Duck Butter has a daring premise but the lack of chemistry, distracted script, and forgettable characters leave it unexplored and wasted.
It doesn’t take a genius to figure out that building intimacy in 24 hours is not going to work in reality. But it’s still a novel idea worth exploring in fiction, especially in the age of algorithm-based dating.
Duck Butter was co-written by Alicia Shawkat of Arrested Development fame. She turns in a good performance with Laia Costa. The production design and cinematography add a lived-in world with bright open spaces that these two convincingly inhabit.
While the movie does have a daring premise, the script leaves much to be desired.
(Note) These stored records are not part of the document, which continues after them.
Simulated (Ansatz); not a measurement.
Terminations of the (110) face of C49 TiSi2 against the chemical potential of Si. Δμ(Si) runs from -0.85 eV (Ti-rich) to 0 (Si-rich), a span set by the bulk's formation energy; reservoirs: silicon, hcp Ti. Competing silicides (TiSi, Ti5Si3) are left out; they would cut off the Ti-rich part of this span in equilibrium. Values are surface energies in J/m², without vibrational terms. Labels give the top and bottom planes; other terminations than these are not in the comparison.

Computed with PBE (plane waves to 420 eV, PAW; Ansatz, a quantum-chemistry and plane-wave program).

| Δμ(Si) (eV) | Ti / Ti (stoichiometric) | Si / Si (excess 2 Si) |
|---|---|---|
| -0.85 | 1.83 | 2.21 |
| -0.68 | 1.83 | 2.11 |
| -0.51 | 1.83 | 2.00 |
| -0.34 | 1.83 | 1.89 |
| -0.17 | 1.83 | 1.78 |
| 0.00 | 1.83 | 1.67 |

Two women skip the formalities of dating in an attempt to stop wasting time in it. The challenges that Naima and Sergio face are either convenient for the plot or silly to liven it up – Naima thrusts herself into the situation out of frustration; some odd character pops out of nowhere, an orgy ends as awkwardly as it tries – and fails – to begin.
There’s the stereotypical realistic/conformist vs. idealistic/Boheme difference in personalities. Naima is convincing enough of a character who’s too smart for her own good. On the other hand, Sergio is conveniently written to be her foil.
All the while the movie doesn’t really explore what this 24-hour intimacy means for these two people other than getting deprived of sleep and having sex every hour. Their supposed pillow talk of naturalistic conversations are pat confessions. The intimate scenes look more like an introduction to how lesbians have sex. The entire treatment feels staged which made the chemistry between the two unconvincing.
Duck Butter has a novel idea. Unfortunately, it can’t hit the open-ended complexities that the Weekend, a similar movie that explores attraction and intimacy constrained by time, was able to poignantly achieve.
Duck Butter is an average lesbian mumblecore with forgettable characters in a silly sex game.